Book review: Astounding!

Astounding!

Astounding! by Kim Fielding

My rating: 3 of 5 stars

Another short, breezy read. The elevator pitch might be “Road trip with my secret alien lover.”

Astounding! tells the story of Carter Evans, the editor of a high quality but money-losing speculative fiction magazine called Astounding! As he prepares the final issue, he drowns his sorrow in booze and meaningless sex with strangers. As opposed to meaningful sex with strangers, I suppose. While more than a little drunk, he writes a personal rejection letter to John Harper, a guy who sends terrible stories to the magazine every month, pleading that they be published. Carter doesn’t intend to send the letter, as it’s quite nasty, but being drunk and all that, off it goes.
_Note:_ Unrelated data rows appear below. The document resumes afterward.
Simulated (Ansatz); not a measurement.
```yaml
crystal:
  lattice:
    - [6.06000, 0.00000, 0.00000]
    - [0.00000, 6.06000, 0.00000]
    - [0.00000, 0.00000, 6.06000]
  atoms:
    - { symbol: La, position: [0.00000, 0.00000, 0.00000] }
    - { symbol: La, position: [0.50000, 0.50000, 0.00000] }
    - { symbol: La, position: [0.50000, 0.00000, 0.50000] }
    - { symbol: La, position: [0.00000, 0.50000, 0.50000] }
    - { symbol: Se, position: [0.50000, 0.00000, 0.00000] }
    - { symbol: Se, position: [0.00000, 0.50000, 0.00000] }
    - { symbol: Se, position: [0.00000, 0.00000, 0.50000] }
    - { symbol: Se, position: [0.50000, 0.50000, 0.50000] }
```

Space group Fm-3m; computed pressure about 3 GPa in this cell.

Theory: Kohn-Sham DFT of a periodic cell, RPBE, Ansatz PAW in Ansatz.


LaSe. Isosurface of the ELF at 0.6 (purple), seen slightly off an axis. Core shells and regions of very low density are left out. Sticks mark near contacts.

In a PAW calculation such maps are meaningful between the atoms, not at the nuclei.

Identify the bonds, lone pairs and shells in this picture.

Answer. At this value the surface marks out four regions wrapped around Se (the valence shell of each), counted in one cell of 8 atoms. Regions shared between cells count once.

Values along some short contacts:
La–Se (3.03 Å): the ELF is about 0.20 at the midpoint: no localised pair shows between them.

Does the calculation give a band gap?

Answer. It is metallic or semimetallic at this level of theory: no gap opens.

He impulsively decides to apologize in person by driving from Seattle to Portland, where he finds John living in a small duplex. John looks like Tab Hunter, and all his furniture and belongings have a similarly vintage style. After the apology is accepted, John invites Carter to spend the night–on the couch–because the drive back to Seattle is long and it’s late. Carter agrees because he finds John super-hot. When they accidentally bump into each other in the narrow hallway as each prepares for bed the inevitable happens, then happens a few more times after that.

The story kicks into high gear when Carter’s friend, Freddie, an author of a Game of Thrones-style bestselling series, convinces Carter to join him and his partner on a RV trip to Yosemite. Carter impulsively gets them to stop in Portland, where they pick up John.

John is very polite and shy and charms everyone and is an alien in disguise. He wanted his stories published to serve as a beacon to his people-electrical beings without bodies–that he was ready to return home after a kind of fact-finding mission.

John and Carter (get it?) fall head over tentacles in love (kidding, there are no tentacles, though they get a mention), and this is complicated by John’s inevitable return home when that last issue of Astounding! hits the newsstands and his alien cohorts arrive to fetch him.

From here there are shenanigans, most of them occurring on the trip in the RV. The heart of the story feels almost like the travelogue of a good friend, recounting activities and meals, doing touristy things, braving the great outdoors where cellphones lose reception, all minus the boring slides (or posts to social media) you are forced to endure.

The arc of the story is predictable, but it’s presented so pleasantly and with such warmth that it feels like snuggling up with whatever favorite thing it is that comforts you. Most of the conflict is of the “breaking hearts” variety, Carter grows as a person, John grows as an alien-inside-a-fake-person and it’s all just kind of sweet.

I did find the ending a bit odd. Without going into spoilers, Carter recalls how he and Freddie define a “pancake part” in a story. It’s a scene that comes after the climax and denouement, being both unnecessary and making the story too long. And the final scene of Astounding! feels exactly like that. Still, it doesn’t detract much from what precedes it.

As expected in a story like this, the science is not exactly rigorous, bending to the needs of the plot, but there is a simple joy in watching a couple fall in love and remain smitten, affected only by external forces that seek to separate them. This is essentially light, romantic fluff with a science fiction twist, so if you’re up for that (with the requisite sex scenes, presented in semi-explicit detail), Astounding! may charm.